A cat with a name tag

Several Mesh-ish implementations simply say that products must reside in their common database. This is probably heresy to the true Mesh enthusiasts, but it has the advantage of being doable. To simplify even further, some have said that as a starting point a data product is a single table. Others are comfortable with serving a data model up as a data product, or saying that their dataset resides in a database for those who feel like that, or a CSV/Parquet file in a bucket somewhere for those who prefer that.

Common to these implementations is that a data product is the information, combined with an “interface” which is some combination of the API and the data format.

Interfaces come in many forms though. The “I” in both GUI and API is for “interface”, so the technical definition of a data prodct doesn’t rule out a dashboard as a data product interface. But is data that only has a dashboard as an interface a data product? The problem with answering “yes” to that question is that it goes against the original problem data mesh intended to solve: Sharing data between analytical teams. Implicitly, this means joining data and genreally letting the analytics teams analyze the data in whatever fashion they prefer. Feel free to add a dashboard to your data product, but your consumers probably want programmatic access.

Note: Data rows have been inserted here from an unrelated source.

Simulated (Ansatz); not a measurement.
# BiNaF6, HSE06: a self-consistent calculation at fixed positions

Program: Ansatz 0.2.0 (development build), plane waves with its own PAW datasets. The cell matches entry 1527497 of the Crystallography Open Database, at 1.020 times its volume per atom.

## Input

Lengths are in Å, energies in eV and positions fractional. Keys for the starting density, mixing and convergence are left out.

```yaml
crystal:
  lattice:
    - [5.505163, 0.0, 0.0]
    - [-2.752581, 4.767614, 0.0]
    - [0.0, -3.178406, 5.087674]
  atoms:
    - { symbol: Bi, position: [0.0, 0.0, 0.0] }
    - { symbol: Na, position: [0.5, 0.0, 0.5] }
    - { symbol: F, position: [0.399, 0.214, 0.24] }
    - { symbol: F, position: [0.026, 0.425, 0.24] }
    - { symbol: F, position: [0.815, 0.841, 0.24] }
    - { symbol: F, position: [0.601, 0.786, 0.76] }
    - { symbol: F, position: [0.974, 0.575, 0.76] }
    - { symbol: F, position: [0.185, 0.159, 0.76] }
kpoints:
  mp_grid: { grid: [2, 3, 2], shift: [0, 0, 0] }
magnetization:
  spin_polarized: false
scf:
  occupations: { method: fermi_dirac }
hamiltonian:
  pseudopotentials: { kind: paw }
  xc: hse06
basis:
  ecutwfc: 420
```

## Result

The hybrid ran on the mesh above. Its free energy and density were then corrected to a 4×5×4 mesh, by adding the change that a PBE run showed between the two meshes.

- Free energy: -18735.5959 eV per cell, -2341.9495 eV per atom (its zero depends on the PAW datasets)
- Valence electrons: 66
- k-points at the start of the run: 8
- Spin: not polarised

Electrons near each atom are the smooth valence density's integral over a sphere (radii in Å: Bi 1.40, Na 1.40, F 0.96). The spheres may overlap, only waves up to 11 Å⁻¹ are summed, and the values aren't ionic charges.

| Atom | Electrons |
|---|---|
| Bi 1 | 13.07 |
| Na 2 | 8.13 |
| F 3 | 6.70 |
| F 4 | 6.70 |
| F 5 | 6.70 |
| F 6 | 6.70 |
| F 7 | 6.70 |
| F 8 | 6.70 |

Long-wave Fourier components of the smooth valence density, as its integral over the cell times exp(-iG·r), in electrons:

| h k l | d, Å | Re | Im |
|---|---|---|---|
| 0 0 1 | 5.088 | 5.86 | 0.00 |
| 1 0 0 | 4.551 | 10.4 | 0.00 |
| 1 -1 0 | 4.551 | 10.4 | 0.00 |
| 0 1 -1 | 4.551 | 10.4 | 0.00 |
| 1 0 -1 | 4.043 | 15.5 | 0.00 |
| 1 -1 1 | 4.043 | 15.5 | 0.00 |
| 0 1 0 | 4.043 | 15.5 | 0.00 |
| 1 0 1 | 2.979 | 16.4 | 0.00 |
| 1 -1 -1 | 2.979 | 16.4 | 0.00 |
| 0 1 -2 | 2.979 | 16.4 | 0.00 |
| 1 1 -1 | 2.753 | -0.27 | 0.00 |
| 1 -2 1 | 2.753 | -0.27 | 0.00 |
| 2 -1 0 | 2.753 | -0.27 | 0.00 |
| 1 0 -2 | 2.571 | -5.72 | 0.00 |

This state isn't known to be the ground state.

We think of data products as something that companies share internally, it seems that few take inspiration from the many companies that actually buy or sell data. Yet I suspect most data people live in organizations that buy data. And if they buy it, it kind of has to be a product. So far, the evidence suggest that it doesn’t take much for something to be a data product. Some companies even sell “We OCR’ed these freely available government PDF for you” as a data product.

The requirements of these commercial data products are usually:

  • A producer that enjoys high trust in the market.
  • Unique data or data that is processed in a way that takes resources/expertise.
  • Some data format, usually CSV files but sometimes fun stuff like Excel or XML (no, I haven’t seen parquet yet).
  • Some exchange format, usually SFTP but increasingly Snowflake Marketplace or similar solutions. And yes, REST APIs too.
  • Some form of documentation of what the data actually is. Unlike what “enterprise metadata architects” dictate in their powerpoints, this documentation is often… imperfect.
  • Ideally, some notification system when there are changes to the data structure such as added/removed columns etc.

To end with David’s example of Bloomberg as a data vendor, they don’t just offer the bloomberg terminal but also loads of other data. REST APIs, SFTPs, and even isolated, integrated notebook environments with access to data through their own query language. Some of these are clearly data products, some of them might be a hybrid, but if the bloomberg terminal is a data product, I have trouble coming up with an operationalizable definition that won’t include their news division as well.

For all my reliance on data mesh to explain data products, I am actually happy that there are many different definitions. The data mesh community has had a tendency to be a little religious, reading Zhamak and a few others like scripture. While it can be annoying to read many different definitions of the same concept, I suspect the alternative is worse.